Updated: Aug 16
So I went to the football game. It was awesome.
Thankfully, Michigan State won.
And the memories that me, my wife, and our friends created will last a lifetime.
Truthfully, in the moment, there were parts of the experience that weren't great. It was really hot, which meant 4 hours of straight sweat. We walked way too long trying to find the old college house of a friend. The drive back took really long because traffic was so bad. By the end of the night, we were exhausted and just wanted to be home.
But, we will not remember those kinds of moments (even 8 hours later, I'm having to think hard to remember the "negative" parts of the night). Instead, we remember the friends, the positive experiences, and the stadium shaking with excitement.
Happy memories from experiences get better as time goes on. The value of "stuff" decreases.
Over time, our memory plays a trick on us. And it's a trick we can take advantage of to gain more happiness.
As time goes on, our memories tend to elevate the positive parts of the experience and decrease the negative parts. Memories get better with time. They typically age well.

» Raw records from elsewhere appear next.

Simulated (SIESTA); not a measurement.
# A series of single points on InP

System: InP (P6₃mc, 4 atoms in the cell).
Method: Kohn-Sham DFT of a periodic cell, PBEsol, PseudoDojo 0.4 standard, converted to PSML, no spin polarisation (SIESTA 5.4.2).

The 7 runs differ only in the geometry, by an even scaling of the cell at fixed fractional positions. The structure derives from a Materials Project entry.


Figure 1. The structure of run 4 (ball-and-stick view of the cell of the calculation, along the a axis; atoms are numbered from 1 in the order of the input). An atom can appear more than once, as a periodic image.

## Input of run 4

And because memories of good experiences age well, they continue to give us a shot of happiness every time we think of them. That's why so many people long for the "good old days." It's a positively curated memory that still provides happiness decades after it happened.
Conversely, the happiness that a product delivers to us typically declines. When we buy something new, it might provide us with a lot of joy and excitement for the first week or month. But, a year later, we've typically moved on to something else. Worse, the longer we have the product, the more evident its shortcomings become.